People often come to mediation unprepared.
It wastes time and money.
Here are some things to consider BEFORE you show up at mediation:
1. What are the possible strengths of your case?
2. What are the possible weaknesses of your case?
Yes, all cases have strengths AND weaknesses.
Even the thinnest pancake has 2 sides.
No case is EVER a "slam-dunk".
There are always two sides to the story.
3. What has the judge done in the past in cases similar to yours?
Each case is unique -- but knowing how the judge has ruled in the past can be very helpful.
4. If you have a jury trial scheduled, how have juries in your county ruled in the past?
Remember - in family cases - juries are allowed BUT they do not make all the decisions. The law in Texas still allows judges to have input in the final outcome of the case. Talk to your attorney about this and possible outcomes BEFORE showing up at mediation.
5. To settle the case NOW, what will you do to resolve the matter today?
6. What do you think the other side would say to question #5?
Crawl in the other party's head and try to assess their best and worst day in court.
7. What is your absoute worst deal that you would accept to settle this case NOW?
8. What do you think the other side would say to question #7?
9. What is the very best outcome you can expect if you go to trial?
10. What do you think the other side would say to question #8?

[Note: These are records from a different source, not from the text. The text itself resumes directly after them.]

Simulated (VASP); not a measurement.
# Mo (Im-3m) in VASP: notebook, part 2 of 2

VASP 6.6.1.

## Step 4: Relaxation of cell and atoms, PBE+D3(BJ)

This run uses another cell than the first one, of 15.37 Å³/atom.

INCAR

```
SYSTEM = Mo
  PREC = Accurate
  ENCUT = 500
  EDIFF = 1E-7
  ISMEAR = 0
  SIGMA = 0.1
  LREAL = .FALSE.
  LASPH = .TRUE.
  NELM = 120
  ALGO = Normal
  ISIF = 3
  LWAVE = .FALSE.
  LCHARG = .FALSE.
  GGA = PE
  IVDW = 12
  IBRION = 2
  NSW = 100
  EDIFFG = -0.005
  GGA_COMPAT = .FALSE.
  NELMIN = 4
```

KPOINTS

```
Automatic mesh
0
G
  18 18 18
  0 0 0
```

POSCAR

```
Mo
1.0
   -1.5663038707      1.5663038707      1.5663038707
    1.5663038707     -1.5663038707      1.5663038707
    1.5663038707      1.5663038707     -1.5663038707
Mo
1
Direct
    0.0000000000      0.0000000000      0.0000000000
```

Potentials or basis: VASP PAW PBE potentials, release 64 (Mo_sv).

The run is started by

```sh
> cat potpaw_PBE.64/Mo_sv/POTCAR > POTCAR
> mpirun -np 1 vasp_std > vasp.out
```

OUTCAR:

In family courts, judges tend not to give either party 100% of what they ask for. Most judges try to let both sides leave feeling that they "won" something.
For example, even in a really bad property division case, the judge rarely (if ever) gives 100-0 split. Most like 50-50 or 45-55 or maybe (not very often) 60-40. After 25 years, I've seen a few 90-10 but that normally only occurs when there is little community property and the 10% party has a huge separate property estate.